GHC professor part of exclusive program
by Cheree Dye
Jun 17, 2014 | 991 views | 0 0 comments | 12 12 recommendations | email to a friend | print
Georgia Highlands professor Thomas Harnden, among 14 professors statewide, completed the Governor’s Teaching Fellow for the 2014 Summer Symposium Program. Held at the University of Georgia in May, the program provides higher-education instructors the opportunity to broaden skills in teaching and utilizing technology in the classroom.

The No. 1 thing I gained from the experience is that the process of teaching and learning is not universal and that the process should be contextualized to better serve the population of students who attend the various institutions all over Georgia. By applying new techniques of classroom and institutional analysis, we can increase student success,” Harnden said.

Former Gov. Zell Miller began the Governor’s Teaching Fellow in 1995 with the idea of equipping educators at both public and private higher-education institutions with the tools to remain current in their use of technology and the latest teaching techniques.

“[The] GTF program is ... an opportunity for educators to exchange ideas as well as learn new and innovative ways of teaching,” Harnden said. “The objective of the program is to have fellows go out and help ‘educate the educators’ regarding issues in higher education as well as new ways of approaching the art of instruction.

“If educators engage in reflection regarding our practice(s) as well as reflect on the biographies and lived experiences of our

students, then we can make more informed decisions that will create a meaningful learning experience.”

During the two-week symposium, most of the exercises focused on moving away from traditional lectures and using methods that encouraged higher student engagement, Harnden said.

­A popular exercise is “flipping the classroom.” GTF participants explored various ways to reverse the normal processes of the classroom.

Harnden’s application of the concept was food insecurity, which is the decreased ability to access quality food. Harnden said normally he would define food insecurity and then list the primary factors that may affect a family’s ability to access food. However, in a flipped classroom the professor would have the students research the concept before class and then in class the students would be divided into groups and have each group identify the different social, political, economic and educative dimensions that affect food insecurity in the U.S. Using this flipped method puts the onus on the students to gather information and critical analyze the meaning of the concept.

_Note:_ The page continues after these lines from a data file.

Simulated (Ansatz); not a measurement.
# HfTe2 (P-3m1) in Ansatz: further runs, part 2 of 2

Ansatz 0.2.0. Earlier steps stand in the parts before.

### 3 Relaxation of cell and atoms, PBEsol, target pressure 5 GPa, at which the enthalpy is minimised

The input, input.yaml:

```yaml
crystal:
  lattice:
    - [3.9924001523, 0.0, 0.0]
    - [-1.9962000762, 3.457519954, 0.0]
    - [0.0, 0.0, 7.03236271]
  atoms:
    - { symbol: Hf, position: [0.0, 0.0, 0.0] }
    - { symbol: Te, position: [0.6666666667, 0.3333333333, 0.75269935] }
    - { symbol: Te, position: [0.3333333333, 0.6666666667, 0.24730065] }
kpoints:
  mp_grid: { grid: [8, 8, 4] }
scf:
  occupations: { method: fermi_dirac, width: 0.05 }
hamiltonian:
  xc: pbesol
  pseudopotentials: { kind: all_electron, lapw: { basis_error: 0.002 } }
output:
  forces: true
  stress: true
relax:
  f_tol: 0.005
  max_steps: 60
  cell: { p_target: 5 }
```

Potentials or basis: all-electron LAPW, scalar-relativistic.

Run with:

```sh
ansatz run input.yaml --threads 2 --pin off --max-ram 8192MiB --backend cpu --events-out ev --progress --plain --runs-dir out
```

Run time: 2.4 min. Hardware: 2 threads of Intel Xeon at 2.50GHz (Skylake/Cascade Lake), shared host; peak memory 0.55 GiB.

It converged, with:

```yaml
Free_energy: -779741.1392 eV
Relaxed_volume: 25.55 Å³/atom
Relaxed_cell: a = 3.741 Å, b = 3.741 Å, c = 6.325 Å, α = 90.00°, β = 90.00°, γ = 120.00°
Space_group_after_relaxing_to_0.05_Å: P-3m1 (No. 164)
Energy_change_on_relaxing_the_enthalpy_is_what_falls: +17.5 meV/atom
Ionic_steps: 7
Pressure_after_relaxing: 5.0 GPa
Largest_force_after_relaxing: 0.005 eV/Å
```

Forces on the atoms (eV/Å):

Laura Musselwhite, interim vice president for academic affairs at GHC, said, “It is important for educators to expand their experience because the sharing of concepts across different disciplines demonstrates how learning is interconnected. Everyone can learn from others with different perspectives.”

Various aspects of technology were explored during the program.

“We learned how to develop short podcasts that can be used for online classes in order to add a more human touch as well as give quick lectures on concepts that are more difficult for students to grasp. We also discussed the use of Skype, Facetime and Collaborate to reach students who may feel isolated and need help with their studies, or for advising. In essence, we discussed both current forms of offering classes as well as the various classrooms of the future,” Harnden said.

The greatest satisfaction as an educator Harden said is witnessing the personal transformation education brings.

“Over the last 22 years of teaching I have seen students increase their ability to think deeply, critically and become more productive citizens. The largest challenge I face is not being able to help 100 percent of my students recognize their full potential. I firmly believe that every single one of my students has the ability to achieve their goals and aspirations.”